The U.S. Census Bureau Gets Some Sense Knocked into Them


Allyson Werner
Staff Writer

In February of 2013, the United States Census Bureau voted to eliminate the term ‘negro’ from all surveys. The change will take effect next year when the annual American Community Survey will be distributed to approximately 3.5 million people. Prior to the decision, the term was listed in conjunction with the terms “black” and “African American.”

When asked to write this article, I was confused. How could a government institution in the year 2013 utilize a term so outdated and derogatory? As it happens, research conducted on behalf of the Census Bureau in 2010 concluded that a small minority of the African American population in the United States, specifically the older generation residing in southern states, still identifies with the term “negro.” According to an article in the Huffington Post, in 2000, about 50,000 people specifically wrote in the word “negro” when asked how they wished to be identified. In 2010, that number dropped to 36,000. Despite the drop, it was then decided that the term would not be removed.

Robert Groves, a former Census Bureau director, defended the bureau’s decision. He insisted that the goal was inclusiveness. He and his colleagues hoped that every American would be able to identify with one of the terms presented on surveys. While I do not doubt the bureau’s motives, I do feel that this was the wrong decision. Although a small minority of the African American population does identify with the term, a large majority considers the term offensive and outdated, and in the United States, majority rules.

The term “negro” gained prominence when Portuguese and Spanish settlers traveled to the Americas nearly five centuries ago. The word ‘negro’ refers to the color black in both languages. European settlers in what would become the United States then adopted the term, and it remained prominent during slavery, reconstruction and the Jim Crow era before losing prominence during the civil rights movement of the 1960s; however, at the time, opinions varied on the issue. After all, Martin Luther King Jr. used the term in his famous “I have a dream” speech. Nevertheless, shortly after the movement was a success, the term lost legitimacy and many came to view the word as derogatory and outdated.

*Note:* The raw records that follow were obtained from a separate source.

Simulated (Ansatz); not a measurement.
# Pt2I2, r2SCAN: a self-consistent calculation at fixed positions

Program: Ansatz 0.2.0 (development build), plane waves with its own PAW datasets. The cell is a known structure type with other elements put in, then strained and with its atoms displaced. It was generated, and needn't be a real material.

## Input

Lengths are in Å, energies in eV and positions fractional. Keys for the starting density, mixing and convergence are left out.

It was at this time, after the success of the civil rights movement, that the U.S. Census Bureau should have conducted research on the matter, but unfortunately, research was not conducted until 2010, some 50 years later. It is appalling that a term, which peaked during the Jim Crow era of segregation, still maintained official use into the 21st century.

I will admit that vocabulary and popular culture is constantly changing. For example, the term “negro” was preceded by the term “colored.” However, as a government institution, it is one responsibility of the U.S. Census Bureau to remain up to date on sensitive racial vocabulary. Money for research and polls on the matter must be budgeted during every fiscal year to keep up with the pace of the English language and popular culture.

Many students on campus shared my shock. A woman, who wishes to remain anonymous, stated, “I frankly was quite surprised that the term ‘negro’ was still being used on the Census. My understanding is that the census is asking people to specify how they would identify themselves, and I can’t recall the last time I heard anyone describe themselves as ‘negro.’”

It’s about time the U.S. Census got some sense into them, and eliminated a term with such a negative connotation. Simply put, it’s better late than never.